There are some attempts to automatically classify the Mizo tones. For example, recently, Gogoi et al. (Reference Gogoi, Dey, Lalhminghlui, Sarmah and Mahadeva Prasanna2020) used a deep neural network-based classifier to recognize Mizo tones with an accuracy of 74.11% with f0 features capturing average f0 and f0 slope. The confusion matrix reported in this work showed that 30% of the errors were due to the misclassification of the falling tones as low tones and vice-a-versa. As mentioned earlier, the previous studies on Mizo tones did not attempt to conduct any controlled production experiment to characterize the acoustic properties of Mizo tones. The only acoustic study dedicated to characterizing Mizo tones, i.e., Sarmah & Wiltshire (Reference Sarmah and Wiltshire2010b), has limited data, that too recorded from a single female speaker. Additionally, the impressionistic accounts of Mizo tones did not provide minimal sets of contrasting lexical tones in commonly used words in Mizo. These gaps have resulted in disagreement regarding the number and types of lexical tones in Mizo as mentioned in this section. Hence, in the present study, we aim to fill these gaps in knowledge by recording complete minimal sets and near-minimal sets from multiple speakers. With a more thorough data collection methodology, we provide an exhaustive better acoustic description of the tones in Mizo.
3. Methodology
The current study is a production study aimed at determining the primary acoustic features associated with the tones in Mizo. The data collection procedure, analysis, and statistical modeling methods are described in the following subsections.
3.1 Participants
There were 10 Mizo native speakers (five male, five female) who participated in this study, and they all were born and brought up in Mizoram. At the time of recording their speech in 2019, they were studying in Guwahati city of Assam and were affiliated to various academic institutions. Their age range is 22–29 with an average of 25 years. Besides Mizo, all participants could speak and understand English.
3.2 Data lists
The data list consisted of two Mizo tonal minimal sets and two other tonal near minimal sets obtained from the syllables /thaŋ, vai/ and /bel, lem/ respectively, resulting in 16 unique words as presented in Table 2. As shown in the table, the segmental contexts (onset and coda) are the same for the 16 lexical words used in the study, however, there are vowel length differences as claimed by Chhangte (Reference Chhangte1993). As mentioned in Section 2, some of the words in the minimal sets reported in the literature are not frequently used; therefore, the participants were unfamiliar with them. Hence, words with phonological vowel length differences that were familiar to the participants were included. The vowel length difference is considered a fixed effect in all statistical analyses in this work. As mentioned in Section 1, the 16 lexical words are recorded in three different contexts: in isolation, which is the citation form; in sentence context; and in semantic context. In the sentence context, each of the 16 lexical words is embedded in a sentence frame, /lálîn ____ tìʔ hì moí á tì/, meaning Lali thinks the word ____ is beautiful. Therefore, the preceding and following tones are always the same, falling and low tones, respectively. In the semantic context, all 16 lexical words are embedded in different meaningful natural sentences, as provided in Table A1 of Appendix A. In the sentence context, the target word appears in a fixed sentence frame with fixed tones, whereas in the semantic context, it appears in a natural sentence where words vary, resulting in tone variation.

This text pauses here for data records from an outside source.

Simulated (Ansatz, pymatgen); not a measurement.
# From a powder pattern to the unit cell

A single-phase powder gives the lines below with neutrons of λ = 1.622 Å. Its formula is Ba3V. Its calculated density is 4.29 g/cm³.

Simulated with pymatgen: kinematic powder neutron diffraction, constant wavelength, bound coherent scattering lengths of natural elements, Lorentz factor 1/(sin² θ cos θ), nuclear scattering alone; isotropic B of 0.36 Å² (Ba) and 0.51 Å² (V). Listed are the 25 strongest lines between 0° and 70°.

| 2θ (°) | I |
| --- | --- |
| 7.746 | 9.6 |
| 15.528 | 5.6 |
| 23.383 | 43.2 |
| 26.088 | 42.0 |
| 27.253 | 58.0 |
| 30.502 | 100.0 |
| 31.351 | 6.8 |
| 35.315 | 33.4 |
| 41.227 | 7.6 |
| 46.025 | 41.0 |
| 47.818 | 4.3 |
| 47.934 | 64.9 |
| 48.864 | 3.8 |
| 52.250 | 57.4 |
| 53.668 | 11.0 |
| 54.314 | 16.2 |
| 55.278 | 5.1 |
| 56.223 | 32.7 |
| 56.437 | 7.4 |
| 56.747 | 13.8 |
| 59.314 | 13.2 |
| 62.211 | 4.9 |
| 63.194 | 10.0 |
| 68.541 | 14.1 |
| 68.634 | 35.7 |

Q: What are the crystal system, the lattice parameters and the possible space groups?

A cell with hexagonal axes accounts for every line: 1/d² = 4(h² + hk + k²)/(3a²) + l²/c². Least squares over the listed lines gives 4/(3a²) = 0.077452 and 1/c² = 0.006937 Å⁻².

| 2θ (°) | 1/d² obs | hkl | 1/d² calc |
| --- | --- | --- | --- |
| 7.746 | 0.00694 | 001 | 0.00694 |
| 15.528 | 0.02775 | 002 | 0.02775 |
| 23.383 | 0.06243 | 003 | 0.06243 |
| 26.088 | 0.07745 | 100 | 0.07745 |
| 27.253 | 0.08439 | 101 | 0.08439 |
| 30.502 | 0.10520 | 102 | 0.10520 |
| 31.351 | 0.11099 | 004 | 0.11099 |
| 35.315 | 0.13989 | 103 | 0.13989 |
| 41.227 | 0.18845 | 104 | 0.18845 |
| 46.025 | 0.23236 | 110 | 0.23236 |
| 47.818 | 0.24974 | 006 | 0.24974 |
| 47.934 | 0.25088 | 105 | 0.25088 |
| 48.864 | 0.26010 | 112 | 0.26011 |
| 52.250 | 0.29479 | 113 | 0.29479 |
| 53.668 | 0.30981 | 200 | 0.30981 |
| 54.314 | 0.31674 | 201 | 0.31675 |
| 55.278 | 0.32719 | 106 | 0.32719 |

Table 2. Tonal minimal and near minimal sets in Mizo

3.3 Recording procedure
The data lists were recorded in a quiet room in Guwahati using a Shure SM-10 head-mounted microphone connected to a Tascam DR-100 MKII solid-state recorder. The participants were given the data lists printed on a paper sheet and asked to read aloud as naturally as possible. As mentioned in the previous section, firstly, a speaker reads the target word in the semantic context, then in isolation, and finally in the sentence context. While the order of the contexts remained the same, the order of the words was randomized. Each speaker produced the 16 lexical words in three contexts with three repetitions, resulting in 144 tokens. In total, 1,440 tokens were recorded from 10 speakers in this study. However, only 1,384 tokens were analyzed, as 56 tokens were mispronounced.
3.4 Acoustic and statistical analysis
The speech data was transferred to a PC for analysis using Praat 6.0.21 (Boersma Reference Boersma2001) and subsequent statistical analysis was done in R (Fox & Weisberg Reference Fox and Weisberg2019). Since the TBU in Mizo consists of the vowel and the following sonorant in a syllable (Fanai Reference Fanai1992), the first author, a native speaker of Mizo, marked and annotated the beginning of the vowel and the end of the vowel or sonorant consonant by carefully examining the sound files visually and by hearing. Using a Praat script, pitch values were extracted at every 2% of the total duration of the TBU. The rest of the analyses were done using R. To show gender and person-specific differences in the f0 contours, the raw f0 values are plotted. To normalize the speaker effects, z-score normalization (Rose Reference Rose1991) was carried out for the raw f0 values. The normalized f0 values are plotted for visual analysis.
To see the pitch contour characteristics and to generate smoothened pitch contours for the Mizo tones, the raw pitch values were subjected to DCT. The DCT can represent the temporal behavior of sequences in a compact form in terms of DCT coefficients. The first few DCT coefficients often have significant magnitudes, so the original, long sequence of data points (f0 values in this work) can be represented in terms of a few DCT coefficients. The discrete cosine transform was proposed to represent the fundamental frequency (f0) contours of speech (Teutenberg, Watson & Riddle, Reference Teutenberg, Watson and Riddle2008). Later works demonstrated that a finite number of DCT coefficients can be used to synthesize speech of better quality, as it was able to capture the f0 patterns of intonational phrases more efficiently (Yin et al. Reference Yin, Lei, Qian, Soong, He, Ling and Dai2016).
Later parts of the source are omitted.